1. Executive Summary & Value Proposition

In traditional data architectures, analytical execution requires complex Extract, Transform, Load (ETL) pipelines to extract data from operational sources, dump it into a raw data lake, and then re-load it into a cloud data warehouse. This creates significant latency, increases cost due to compute resources spent on moving data, and leads to data duplication and security risks.

Dremio’s value proposition centers on eliminating these intermediate data movement steps:

Query-in-Place Performance: Queries are executed directly against open file formats (Apache Parquet, ORC, CSV) and open table formats (Apache Iceberg, Delta Lake, Apache-Hudi) stored in object storage.
No ETL Pipelines: Instead of building physical ETL pipelines to create copies of tables for BI tools, users build logical Virtual Datasets (VDS) in a semantic layer.
Decoupled Compute and Storage: Scale processing power independently of storage capacity, paying only for the compute instances utilized during query execution.
Open Data Lakehouse Foundation: Retain control of your data in open, vendor-neutral formats, avoiding proprietary database structures and licensing lock-in.

2. Decoupled Compute & Storage Architecture

Dremio operates on a decoupled architecture, isolating database storage from distributed processing compute resources. It relies on a clustered model comprising two primary roles: Coordinator nodes and Executor nodes.

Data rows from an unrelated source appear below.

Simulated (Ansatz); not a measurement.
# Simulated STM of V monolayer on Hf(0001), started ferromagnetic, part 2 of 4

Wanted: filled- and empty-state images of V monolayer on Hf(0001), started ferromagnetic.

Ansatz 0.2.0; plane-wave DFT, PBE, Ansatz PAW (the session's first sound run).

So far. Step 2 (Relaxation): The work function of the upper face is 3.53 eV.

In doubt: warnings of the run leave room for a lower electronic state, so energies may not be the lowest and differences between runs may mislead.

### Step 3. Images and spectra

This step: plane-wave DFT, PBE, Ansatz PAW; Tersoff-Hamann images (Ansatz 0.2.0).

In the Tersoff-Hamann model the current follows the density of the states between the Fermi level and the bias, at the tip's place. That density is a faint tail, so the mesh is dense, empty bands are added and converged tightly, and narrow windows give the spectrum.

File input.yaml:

       [ BI Tools / SQL Clients / AI Agents ]
                        │
                        ▼ (Arrow Flight SQL / JDBC / ODBC)
              ┌───────────────────┐
              │ Coordinator Node  │ (Planning, Optimization,
              │    (Active)       │  Metadata Catalog, RBAC)
              └─────────┬─────────┘
                        │
         ┌──────────────┴──────────────┐
         ▼ (Fragment Execution Plan)   ▼
  ┌──────────────┐              ┌──────────────┐
  │Executor Node │              │Executor Node │
  │ (C3 Cache,   │              │ (C3 Cache,   │ (Distributed Data
  │  Arrow Engine)              │  Arrow Engine)  Processing & I/O)
  └──────┬───────┘              └──────┬───────┘
         │                             │
         └──────────────┬──────────────┘
                        ▼ (Parallel Read)
           ┌────────────────────────┐
           │ Cloud Object Storage   │ (Apache Iceberg, Parquet)
           │   (S3 / ADLS / GCS)    │
           └────────────────────────┘

Coordinator Nodes

Coordinator nodes serve as the entry points for client connections. Their primary responsibilities include:

Client Communication: Hosting JDBC, ODBC, REST, and Arrow Flight interfaces.
Query Parsing & Validation: Validating user queries against schema catalogs.
Query Optimization: Translating raw SQL into optimized physical execution plans using a cost-based optimizer based on Apache Calcite.
Metadata Management: Reading metadata from catalogs (like Glue, Hive, Polaris, or Nessie) and caching schema information.
Access Control: Enforcing role-based access control (RBAC), column-level masking, and row-level security.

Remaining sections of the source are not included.